And although I said that I have a musical vocabulary now, which is very rudimentary, the idea of the record in my head is really hard to — you can’t put it into words. When it’s finished, I can say it achieved what I wanted or it didn’t. But along the way, it’s a harrowing kind of — it’s a harrowing experience, from the writing of the songs to the touring of the songs to the final arrangements in the studio, to the final count four and do a take, of the songs.

Q: You have a couple of records out. There’s the solo one, and Fading Trails is the new Magnolia record. How would you describe that one? You said it’s hard to put in words while you’re doing it. Now that you’re done with it, can you describe what the concept or idea behind this album was?

A: Well, we wanted to finish — we had an entire session that we wanted to have finished here in Chicago with [Steve] Albini at Electrical. We had a session that we had done in Memphis at Sun Studios with a fantastic engineer, James Lott. He’s worked with all of the great Sun musicians over the years. And we also had this record that was a collaboration between me and David Lowry from Camper Van Beethoven and Cracker, which was a session that we did in Richmond, Va. And then we had music from a session that was to be a full Magnolia record but due to circumstances beyond anyone’s control, the original tapes for the session were lost. So I had only sort of demo quality versions of them. I had professional-quality versions of the songs that could have either been a solo record or the start of a Magnolia record.

So we had all these sessions, and they were all done in a relatively short amount of time, and the label thought it would be a really good idea to take a representative sampling from each of the sessions, make them into a complete record. Because lyrically, thematically, all of the songs are really related. And the wild sonic world that we cover from just these four-track recordings at my house to Sun Studios to Electrical Audio, Albini’s take on recording us live in the room, and then the David Lowery collaboration — I would never have dreamed that somehow this makes a cohesive record, other than lyrically being tied together. But to the fans’ ears, it’s one of the most successful records we’ve done.

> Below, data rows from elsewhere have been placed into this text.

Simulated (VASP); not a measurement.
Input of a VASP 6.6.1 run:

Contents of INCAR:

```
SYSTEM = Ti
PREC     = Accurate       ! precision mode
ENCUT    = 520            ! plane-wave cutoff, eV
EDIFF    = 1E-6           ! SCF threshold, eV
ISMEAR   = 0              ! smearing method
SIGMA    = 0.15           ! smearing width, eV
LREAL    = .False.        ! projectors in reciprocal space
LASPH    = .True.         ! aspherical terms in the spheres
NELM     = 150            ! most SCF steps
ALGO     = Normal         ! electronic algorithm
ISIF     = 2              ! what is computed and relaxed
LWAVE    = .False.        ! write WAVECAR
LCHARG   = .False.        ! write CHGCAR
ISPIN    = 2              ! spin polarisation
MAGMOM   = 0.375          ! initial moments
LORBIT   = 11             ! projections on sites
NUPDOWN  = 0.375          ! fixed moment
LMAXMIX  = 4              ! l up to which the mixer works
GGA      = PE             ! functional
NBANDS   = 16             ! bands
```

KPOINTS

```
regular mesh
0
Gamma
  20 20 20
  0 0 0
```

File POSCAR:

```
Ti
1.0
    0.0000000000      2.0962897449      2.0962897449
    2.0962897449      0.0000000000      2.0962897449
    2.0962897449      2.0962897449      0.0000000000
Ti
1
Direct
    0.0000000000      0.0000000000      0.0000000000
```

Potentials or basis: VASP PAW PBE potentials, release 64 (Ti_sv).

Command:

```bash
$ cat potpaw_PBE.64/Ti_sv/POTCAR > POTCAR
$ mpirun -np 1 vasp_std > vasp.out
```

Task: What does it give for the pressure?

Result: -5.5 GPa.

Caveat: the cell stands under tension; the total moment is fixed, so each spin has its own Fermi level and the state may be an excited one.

So, there’s where chance really took over. I didn’t have a heavy-handed approach to how this record would work out. The label actually just made a suggestion, which they never do — I was floored by them saying, “Why don’t we do this — instead of putting out five records, all in a row, why don’t we put these all together and see if we can make a good record out of it?” For the rest of the material from all of those sessions, none of it’s throwaway material, and the label has something special planned for early next year — a secret. It’s a secret.

[The following year, Secretly Canadian released a box set of the recordings from these various sessions called Sojourner.]

Q: Now, what’s the solo record called?

A: The solo record is called “Let Me Go, Let Me Go, Let Me Go.”

Q: Right. Now is that apart from all of the stuff you’re talking about?

A: It’s an entirely separate thing. That came out a couple of weeks ago.

Q: Is that more, just Jason Molina playing by himself?

A: They didn’t seem to be songs that needed to have full band arrangements. Because I was taking a lot of arrangement chances. I was playing a lot of piano and organs. I don’t ever attempt that out of the songwriting moment. If I write a song and it seems to be appropriate to be doing an arrangement where it’s just voice and one instrument, doing it on piano, when I present that to the band, I’m just going to be playing guitar and have someone else — Mikey will actually play, he’ll write a proper line for the piano.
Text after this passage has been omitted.